Today started out innocently enough. I made myself a huge waffle at our hotel’s continental breakfast bar, Kurt ate cereal without milk. Just another normal day. We followed breakfast with a walk on the beach, where we collected a great assortment of colorful seashell pieces. We walked in the water, which was the perfect temperature. We took pictures by the Atlantic, knowing that in a couple of weeks they’ll be joined by pictures of us by the Pacific. Our shorts got wet when waves caught us off guard while posing. A nice lady took our picture together. A perfect morning.
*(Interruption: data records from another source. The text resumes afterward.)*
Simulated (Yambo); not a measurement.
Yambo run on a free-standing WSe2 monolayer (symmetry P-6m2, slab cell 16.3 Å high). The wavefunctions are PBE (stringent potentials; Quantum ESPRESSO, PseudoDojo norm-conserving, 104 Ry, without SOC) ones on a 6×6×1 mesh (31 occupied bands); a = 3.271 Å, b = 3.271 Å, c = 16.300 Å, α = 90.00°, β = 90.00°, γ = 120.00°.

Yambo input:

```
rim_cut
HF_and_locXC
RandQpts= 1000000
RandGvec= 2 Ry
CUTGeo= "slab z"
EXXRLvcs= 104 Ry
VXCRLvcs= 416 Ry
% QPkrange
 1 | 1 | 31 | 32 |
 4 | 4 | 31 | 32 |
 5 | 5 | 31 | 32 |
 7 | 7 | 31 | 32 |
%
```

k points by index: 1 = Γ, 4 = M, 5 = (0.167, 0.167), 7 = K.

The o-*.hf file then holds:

After cleaning the sand off our feet, we checked out of the hotel and went straight to the Wright Brothers Memorial in Kitty Hawk. It’s a national park — the first one of the trip — so we bought the $80 interagency pass that will admit us to any national park (and permit us to use campgrounds at some of the parks) for the next year. With the Grand Canyon, Yosemite, Yellowstone, and the Badlands in our near future, we’ll get our money’s worth out of the pass by the end of the trip. The Wright Brothers Memorial was far more impressive than either of us expected it to be. There’s a welcome center with a small museum and a gift shop (where I picked up the first of many magnets that will serve as souvenirs of the trip). There are replicas of the buildings in which Wilbur and Orville lived and worked while in Kitty Hawk. There are stone markers showing where the 4 flights they succeeded in making on December 17, 1903 began and ended. There’s a separate set of buildings with exhibits that we didn’t get a chance to see. There’s a huge monument at the top of the hill that was the sand dune marking the spot they chose for their experiments. And there’s a fun sculpture of the first flight and its onlookers. It’s an interesting and lovely place to spend a few hours marveling at the ingenuity of those two guys. When we arrived, there were school-aged kids filling the field leading up to the monument, all flying black kites. Luckily, we snapped a picture right away — they were gone by the time we left the museum and gift shop. Some of our pictures, including that one, will be posted in the Gallery.
We wrapped things up at the park around 12:30, and I offered to drive the first leg of today’s traveling. The fact that we had to cross a long scary bridge to get to the Outer Banks should have clued me in to the possibility that we’d have to cross another long scary bridge to get out of the Outer Banks, but I wasn’t thinking about that at the time. So when we ended up crossing not one but TWO long scary bridges, and when there was construction on the second one causing traffic to come to a standstill for a while IN THE MIDDLE OF THE BRIDGE, I had no one to blame but myself. In between the bridges was Roanoke Island, home of the famous Lost Colony. I mean “famous” in the sense that Kurt thought it sounded familiar, and then he Googled it and educated me about the details, which are these: in the early 1580s, a group of settlers came there from England, stayed about a year, and then went back to England. A few years later, in 1587, another group of over 100 settlers came to stay. They lost communication with people in England for a few years due to wars, etc., and when the next wave of settlers came over 3 years later the original group was nowhere to be found. The island is also the spot where the first English child was born in this country in 1587 (before the colony was lost, apparently).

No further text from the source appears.